Answer
We found the position vector $\vec r$, as you see in the graph below.
Work Step by Step
First of all, we need to recall the given, which are:
$\bullet$ $v_i=16.0\;\rm m/s$ whereas $v_i$ is the initial speed of the burrito launched from the ground level.
$\bullet$ $\theta_0$ is the initial releasing angle of the burrito launched from the ground level which we change many times as mentioned in the problem.

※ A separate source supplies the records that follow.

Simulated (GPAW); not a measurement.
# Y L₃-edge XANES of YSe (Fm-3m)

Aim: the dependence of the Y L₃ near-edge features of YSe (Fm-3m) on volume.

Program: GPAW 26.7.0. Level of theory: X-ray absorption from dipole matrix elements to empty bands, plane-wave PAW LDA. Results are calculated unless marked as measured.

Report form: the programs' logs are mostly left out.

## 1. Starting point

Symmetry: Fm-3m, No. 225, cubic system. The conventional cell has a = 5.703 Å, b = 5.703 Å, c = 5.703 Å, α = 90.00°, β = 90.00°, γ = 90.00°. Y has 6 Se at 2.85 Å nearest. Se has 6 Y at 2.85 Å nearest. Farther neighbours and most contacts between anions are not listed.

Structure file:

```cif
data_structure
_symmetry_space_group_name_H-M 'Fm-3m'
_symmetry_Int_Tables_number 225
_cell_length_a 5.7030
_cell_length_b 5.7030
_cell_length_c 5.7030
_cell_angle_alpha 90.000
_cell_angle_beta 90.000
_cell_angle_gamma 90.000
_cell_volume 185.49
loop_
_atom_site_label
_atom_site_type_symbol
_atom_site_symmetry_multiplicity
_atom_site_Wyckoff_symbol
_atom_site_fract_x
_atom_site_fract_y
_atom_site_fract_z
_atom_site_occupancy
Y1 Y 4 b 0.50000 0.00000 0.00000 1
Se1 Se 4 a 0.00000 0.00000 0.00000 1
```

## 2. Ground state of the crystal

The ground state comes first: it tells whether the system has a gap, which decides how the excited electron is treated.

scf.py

$\bullet$ $\left(\theta_0\right)_a=40.0^\circ$ whereas $\left(\theta_0\right)_a$ is the first releasing angle.
Now to find the vector $\vec r$ for the releasing first angle of $40^\circ$.
We know that $\vec r$ has two components.
The first one is the horizontal displacement component which is given by
$$x=x_0+v_{ix}t+\frac{1}{2}a_xt^2$$
in which we know that;
the initial (the releasing point) point is zero $x_0=0\;\rm m$, $v_{ix}=v_0\cos\theta_0$, and $a_x=0\;\rm m/s^2$ since we assume that there are no forces acting on the object horizontally.
Thus,
$$x= v_{0}\cos\theta_0t \tag 1$$
The second one is the vertical displacement component which is given by
$$y=y_0+v_{iy}t+\frac{1}{2}a_yt^2$$
in which we know that;
the initial (the releasing point) point is also zero since the burrito is released from level ground $y_0=0\;\rm m$, $v_{iy}=v_0\sin\theta_0$, and $a_y=-g\;\rm m/s^2$ since the object is moving under the free fall acceleration due to Earth's gravitational pull. The negative sign is due to the force direction which is downward toward the Earth's center
Thus,
$$y= v_{0}\sin\theta_0t-\frac{1}{2}gt^2\tag 2$$
Recall that the position vector is given by
$$r=\sqrt{\left(x-x_0\right)^2+\left(y-y_0\right)^2} $$
and we know that, at $t=0$, $x_0=y_0=0$.
Hence,
$$r=\sqrt{\left(x \right)^2+\left(y \right)^2} $$
Plugging from (1) and (2);
$$r=\sqrt{\left( v_{0}\cos\theta_0t \right)^2+\left(v_{0}\sin\theta_0t-\frac{1}{2}gt^2\right)^2} $$
Now we just have to plug the given, the first given and the third given, from above.
$$r=\sqrt{\left( 16\cos40^\circ t \right)^2+\left(16\sin40^\circ t-\frac{1}{2}\cdot 9.8t^2\right)^2} $$
Now we just have to plug this formula into any software calculator to find the vector $\vec r$.